I had never really believed in the phrase, “Fake it till you make it.” The scaredy-cat law-abider in me had always thought, “what if you get caught? It’s so much safer to only do what you’re sure of.” But little did I know, much of perceived adulthood consists of making things up as you go.
As a child, I remember my parents laying down rules like, “Don’t eat sweets before dinner,” or “Don’t sleep with your hair wet,” and I followed them, and believed in them like they were universal laws carved in stone. And as a child, I never questioned these things because I just figured, they’re adults, therefore they know best. These mantras, idioms, philosophies, rules must have come from a vast archive of knowledge and experience. But really, they probably came from “something my mom read somewhere once,” or “she had a headache after sleeping with her hair wet once.” I’m sure there’s some truth in them, but some truths, as I’ll grow to learn, are relative.
I should have seen the signs during a hilarious episode involving my ludicrous mother and a scared-shitless Four Seasons staffer. My boyfriend had come to visit me in Hong Kong all the way from America for the first time and we wanted to take him to dimsum. Specifically, we wanted to take him to the best dimsum in town which happens to be from the Chinese restaurant at the Four Seasons. As you’d expect, however, one does not simply have dimsum there unless one makes a reservation months in advance. One morning, we woke up, and my mom came prancing into my room with her chest puffed out. She said, “I got us a table at the Four Seasons for dimsum.” I gawked at her and asked how, to which she responded, “I called, pretending to push an existing reservation back an hour, and when they said they couldn’t find the reservation, I flipped out on them. So they 'made it up to me.'”
My mother’s antics aside, the main takeaway from this story is that if you believe what you’re saying and doing, or at the very least, come across like you do, then very few people will question you. It’s a dangerous game, and in my scaredy cat world, a gateway drug to a life of identity theft, but there is some value in it. I mean, look at the very foundation of college, where a bunch of teenagers are plucked from their homes to live in a four-year bubble. You could have been a pimply nerd called James in high school, but if you want, you can reinvent yourself as a cool, coding genius named Jim in college. No one will question you, and soon, neither will you.

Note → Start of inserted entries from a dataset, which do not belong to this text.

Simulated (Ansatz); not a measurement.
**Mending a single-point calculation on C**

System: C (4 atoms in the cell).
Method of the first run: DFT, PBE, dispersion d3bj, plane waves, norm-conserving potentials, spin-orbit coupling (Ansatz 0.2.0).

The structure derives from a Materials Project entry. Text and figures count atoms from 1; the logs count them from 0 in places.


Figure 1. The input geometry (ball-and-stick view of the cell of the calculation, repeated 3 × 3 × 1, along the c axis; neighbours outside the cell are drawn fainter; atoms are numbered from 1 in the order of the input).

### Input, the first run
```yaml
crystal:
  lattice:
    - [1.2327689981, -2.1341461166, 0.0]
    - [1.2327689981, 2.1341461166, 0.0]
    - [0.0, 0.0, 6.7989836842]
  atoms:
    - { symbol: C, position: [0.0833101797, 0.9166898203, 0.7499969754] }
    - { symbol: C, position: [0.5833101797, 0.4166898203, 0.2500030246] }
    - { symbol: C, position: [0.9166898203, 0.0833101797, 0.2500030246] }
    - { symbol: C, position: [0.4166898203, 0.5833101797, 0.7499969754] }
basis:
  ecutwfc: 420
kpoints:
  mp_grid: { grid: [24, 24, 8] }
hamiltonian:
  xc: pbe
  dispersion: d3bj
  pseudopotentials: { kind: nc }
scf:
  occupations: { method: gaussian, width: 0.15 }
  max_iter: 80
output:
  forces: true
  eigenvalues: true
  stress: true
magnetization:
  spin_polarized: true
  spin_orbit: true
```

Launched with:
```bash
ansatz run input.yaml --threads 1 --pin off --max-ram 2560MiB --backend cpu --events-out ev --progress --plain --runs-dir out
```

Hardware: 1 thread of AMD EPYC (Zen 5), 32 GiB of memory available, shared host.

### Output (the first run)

It’s an incredibly valuable skill when it comes to fostering a sense of authority whether you’re an assistant or the president. In a prime example in the cheesy college show Greek, Casey, the president of her sorority, made a mistake by exempting her best friend from a rule she laid down for the rest of the house, creating much animosity from the rest of the sisters. At first she attempted to remedy the situation by apologizing, but the sisters only took advantage of her softened position. So finally, she let them vent and then shut them down for good, essentially exclaiming (and I paraphrase), “Yes I fucked up, and I accept the consequences, but I am still president so you still need to respect me.” At some point, you just need to stop apologizing and start standing by your decisions, both good and bad, because the truth is, if you don’t back yourself up, then how can you expect others to do the same?
When I first began realizing this, it felt like a rug was yanked out from under me. All of the adults and authoritative figures that once loomed large now seemed small and suspect. But as I stumbled over the rug and thought I would fall on the concrete, I found myself on….lets say, dirt, because the good news is, there really aren’t as many ways to fail as I thought.